The Bangladesh Power Development Board (PDB) revealed that it overpaid the Bangladesh Petroleum Corporation (BPC) by Tk 644 crore for furnace oil supplied to power plants over the last 18 months. During a recent public hearing, PDB officials highlighted that BPC consistently charged Tk 86 per litre for furnace oil, despite procurement costs fluctuating between Tk 57 and Tk 83 per litre monthly.
PDB emphasized that a pricing mechanism based on a weighted average of domestic and imported costs should be implemented instead of a fixed rate. According to Md Jahangir Alam Mollah, a PDB director, the cost of furnace oil at the state-owned Eastern Refinery should not exceed the global benchmark price known as Free on Board (FoB), which BPC currently surpasses.
The public hearing conducted by the Bangladesh Energy Regulatory Commission (BERC) focused on furnace oil pricing for the first time. PDB, as the major consumer of BPC’s furnace oil used in government oil-fired power plants, voiced concerns regarding the pricing structure.
The country’s furnace oil-based power generation capacity stands at 5,634 megawatts, constituting about 20 percent of the total capacity. BPC annually sells around 8-9 lakh tonnes of furnace oil, with a significant portion utilized by government-owned power plants. Despite receiving substantial government subsidies, PDB incurred a hefty loss due to selling electricity below production costs and acquiring furnace oil at inflated rates from a government entity.

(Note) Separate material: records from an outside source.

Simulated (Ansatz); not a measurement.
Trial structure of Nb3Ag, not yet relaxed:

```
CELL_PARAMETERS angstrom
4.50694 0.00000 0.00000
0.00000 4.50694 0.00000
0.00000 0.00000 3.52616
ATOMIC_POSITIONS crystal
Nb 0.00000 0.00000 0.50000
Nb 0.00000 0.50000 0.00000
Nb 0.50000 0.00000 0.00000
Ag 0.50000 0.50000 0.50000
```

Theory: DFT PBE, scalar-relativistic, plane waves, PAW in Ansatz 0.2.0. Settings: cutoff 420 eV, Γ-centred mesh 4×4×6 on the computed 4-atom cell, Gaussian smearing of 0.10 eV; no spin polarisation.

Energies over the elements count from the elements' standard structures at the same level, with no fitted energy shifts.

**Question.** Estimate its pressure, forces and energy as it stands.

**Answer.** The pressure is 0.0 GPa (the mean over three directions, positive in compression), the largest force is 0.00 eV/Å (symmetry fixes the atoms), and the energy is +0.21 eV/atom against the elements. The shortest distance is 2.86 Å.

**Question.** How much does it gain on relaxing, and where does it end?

Proposals were put forth by PDB to set the furnace oil price at Tk 50.83 per litre based on a comprehensive cost analysis, while BPC suggested a reduction to Tk 81 per litre. BERC’s technical evaluation committee recommended a price of Tk 74.04 per litre.
PDB Chairman Md Rezaul Karim stressed the need for adjustments in power generation costs to shield consumers from escalating fuel expenses. He underlined the importance of ensuring fairness among companies involved in the fuel supply chain.
BPC’s General Manager (Accounts) ATM Selim noted that the global price referenced by PDB lacked consideration for additional costs like duties and charges. Furthermore, BPC and distributor companies proposed higher distribution margins, citing operational losses despite overall profitability.
During discussions, it was revealed that companies distributed significant profit bonuses and dividends to shareholders, emphasizing that the bulk of earnings came from non-operating segments rather than core business activities.
BERC Chairman Abdul Jalil assured a thorough review of all data and evidence to reach a fair decision. Stakeholders have until February 3 to submit written statements before BERC announces its final determination.